The strategy uses Random Forest to predict abnormal stock returns around earnings announcements based on historical data. Positions are taken when predicted returns exceed a threshold, going long for positive and short for negative predictions.
ASSET CLASS: stocks | REGION: United States | FREQUENCY:
Daily | MARKET: equities | KEYWORD: Machine Learning, Financial Statement
I. STRATEGY IN A NUTSHELL
The strategy invests in U.S. stocks from Compustat North America, with missing financial data imputed via SoftImpute. A Random Forest model with 200 trees is trained using a sliding window of five quarters—four for inputs and one for prediction—to forecast 30-day abnormal returns around earnings announcements. The model minimizes mean squared error and trades only when the absolute predicted abnormal return exceeds 0.1, taking long positions for positive predictions and short positions for negative ones.
II. ECONOMIC RATIONALE
Random Forest models outperform alternative approaches in forecasting stock reactions to earnings announcements, offering strong predictive accuracy while mitigating overfitting through ensemble averaging. Using a prediction threshold (ε = 0.1) balances trade frequency and liquidity, enhancing profitability even when micro- and small-cap stocks are excluded. The most influential predictors are accounting-based variables, especially those related to free cash flow, consistent with established evidence that cash flow fundamentals are powerful return predictors—providing the economic foundation for the strategy’s success.
III. SOURCE PAPER
Machine Learning-Based Financial Statement Analysis [Click to Open PDF]

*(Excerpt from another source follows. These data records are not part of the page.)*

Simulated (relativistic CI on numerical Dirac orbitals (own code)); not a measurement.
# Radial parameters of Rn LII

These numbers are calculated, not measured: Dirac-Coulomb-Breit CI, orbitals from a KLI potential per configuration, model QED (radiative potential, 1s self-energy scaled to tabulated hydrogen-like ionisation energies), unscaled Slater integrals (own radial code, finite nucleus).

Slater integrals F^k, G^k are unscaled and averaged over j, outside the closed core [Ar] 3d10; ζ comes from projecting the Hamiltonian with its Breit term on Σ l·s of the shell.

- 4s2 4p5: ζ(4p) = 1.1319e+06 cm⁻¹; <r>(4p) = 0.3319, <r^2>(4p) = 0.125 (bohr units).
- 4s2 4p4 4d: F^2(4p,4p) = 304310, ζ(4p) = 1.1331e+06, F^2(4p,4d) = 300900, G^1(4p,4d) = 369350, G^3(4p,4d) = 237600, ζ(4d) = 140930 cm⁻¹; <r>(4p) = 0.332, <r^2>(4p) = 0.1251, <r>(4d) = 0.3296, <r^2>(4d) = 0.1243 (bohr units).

Amir Amel-Zadeh, University of Oxford – Said Business School, Oxford-Man Institute of Quantitative Finance; Jan-Peter Calliess, University of Oxford – Oxford-Man Institute of Quantitative Finance; Daniel Kaiser, University of Oxford – Oxford-Man Institute of Quantitative Finance; Stephen Roberts, University of Oxford – Oxford-Man Institute of Quantitative Finance
<Abstract>
This paper explores the application of machine learning methods to financial statement analysis. We compare a range of models in the machine learning repertoire in their ability to predict the sign and magnitude of abnormal stock returns around earnings announcements based on past financial statement data alone. Random Forests produce the most accurate forecasts and the highest abnormal returns. (Nonlinear) neural network-based models perform relatively better for predictions of extreme market reactions, while the linear methods are relatively better in predicting moderate market reactions. Long-short portfolios based on model predictions generate sizable abnormal returns, which seem to decay over time. Abnormal returns are robust to various risk factors and load in expected ways on size, value and accruals. Analysing the underlying economic drivers of the performance of the Random Forests, we find that the models select as most important predictors financial variables required to forecast free cash flows and firm characteristics that are known cross-sectional predictors of stock returns.


IV. BACKTEST PERFORMANCE
| Annualised Return | 47.47% |
| Volatility | 18% |
| Beta | N/A |
| Sharpe Ratio | 2.64 |
| Sortino Ratio | N/A |
| Maximum Drawdown | N/A |
| Win Rate | N/A |